Finding a good historical data source

trading systems data source

In the last article, we introduced the idea of building robust trading systems for foreign exchange, and compared some of the characteristics of the FX and Futures markets, with FX having its own unique, but also non-random, behaviour.  This article now explores the first major challenge of actually building a system, namely, building a reliable historical database:

If we were discussing futures markets, this would be relatively straightforward, as there is only one price traded at any given time with a specific volume, which is readily available, direct from almost all of the relevant futures exchanges as well as third parties.  The FX market is rather unique though:

While being by far the most liquid market in the world, it’s also the most fragmented.  With no central exchange, each bank makes its own price, for each currency pair.  Therefore, at any given moment, EURUSD may theoretically be quoted as 1.3340/42 at one bank, 1.3339/41 at another and 1.3341/43 at a third, each with their own white labelled, or proprietary, electronic trading platform, otherwise known as an ECN (Electronic Communication Network).  There are also a growing number of ECNs competing for liquidity, where ‘buy side’ counterparties can submit their own prices into the systems.  This makes it impossible to get a truly complete, clean and accurate picture of intraday FX prices.  However, even the current, fragmented, electronic market is a quantum leap forwards, from only relatively recent years:

In the beginning – Voice Brokers

Before ECNs existed, most FX trading was done over the phone, with a trader sitting on a ‘spot’ desk, as the author once was, with half a dozen ‘broker boxes’, all shouting out prices.  For example a ‘Dollar Mark’ (US Dollar v German Deutsche Mark) spot dealer  (the author pre-dates the Euro) might have one broker box calling out, “thirty, thirty-five, in five” and another, “thirty, thirty-four, three by five” etc., with the ‘three by five’ denoting the size, in millions, that the price was good in and the ‘big figure’ not quoted as that was known by all involved.

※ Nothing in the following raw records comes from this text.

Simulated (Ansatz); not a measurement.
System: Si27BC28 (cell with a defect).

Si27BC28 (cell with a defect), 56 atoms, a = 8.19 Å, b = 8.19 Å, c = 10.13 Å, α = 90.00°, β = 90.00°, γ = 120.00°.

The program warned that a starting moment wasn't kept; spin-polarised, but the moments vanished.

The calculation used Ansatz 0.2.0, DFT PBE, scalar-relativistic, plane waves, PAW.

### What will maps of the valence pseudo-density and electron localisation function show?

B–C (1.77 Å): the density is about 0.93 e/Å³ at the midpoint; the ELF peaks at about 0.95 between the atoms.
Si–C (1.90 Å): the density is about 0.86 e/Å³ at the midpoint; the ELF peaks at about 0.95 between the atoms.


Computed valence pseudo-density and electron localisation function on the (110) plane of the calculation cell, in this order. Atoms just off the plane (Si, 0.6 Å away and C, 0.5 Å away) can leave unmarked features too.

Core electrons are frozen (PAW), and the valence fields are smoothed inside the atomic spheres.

Each trader, for each currency pair, would have a number of boxes shouting out similar prices and hence the classic image of a bank’s trading floor, being a cacophony of sound.  The reality is much different these days, with the voice brokers having been almost entirely replaced by ECNs, particularly in the major currency pairs.

In the days of voice brokers, part of the spot traders’ art was to recognise the brokers voice with the best price, good in the size he wanted to execute, which as a junior dealer, was probably the hardest skill to master; particularly when the broker at each institution wouldn’t always be the same person, as they would need to go to lunch, be away on holiday, or just step off the desk for a few moments.  A junior on a desk would usually cover several dealers, when they similarly stepped off the desk, so may have had over twenty voices to recognise and remember which ‘box’ they were on.  All the deals were also entered manually, unlike today’s ECNs, where the deals automatically go in the trading ‘blotter’.  On this occasion it is probably very fair to say that junior traders today really do have it easy by comparison.

If an order was too large to execute with just one counterparty, a ‘call out’ would be made, where the dealer would stand up and shout, “Get me calls!”  Every other dealer on the desk, would then either call up several banks on, ‘The Reuters’ (an inter-bank chat system) and/or the telephone.  Each dealer would then shout out the prices he was being made and the dealer initiating the activity would make hand signals and shout “yours” or “mine”, to indicate if he wanted to buy or sell.  There was a great deal of ‘spoofing’ that went on, which was part of the art of good execution and mastering the art of spot trading:

For example, if a dealer at one bank took a ‘call’ from another, and found they were a seller, he might also sell, believing a large order was going through and expecting the price to fall, as the other bank continued to execute their order.  This meant that one would often buy from the first few ‘calls’, hoping this would prompt the other banks to believe you were a buyer, drive the price up, quoting higher prices, into which you could then sell.  Hence it was always a game of bluff, counter-bluff and spoof.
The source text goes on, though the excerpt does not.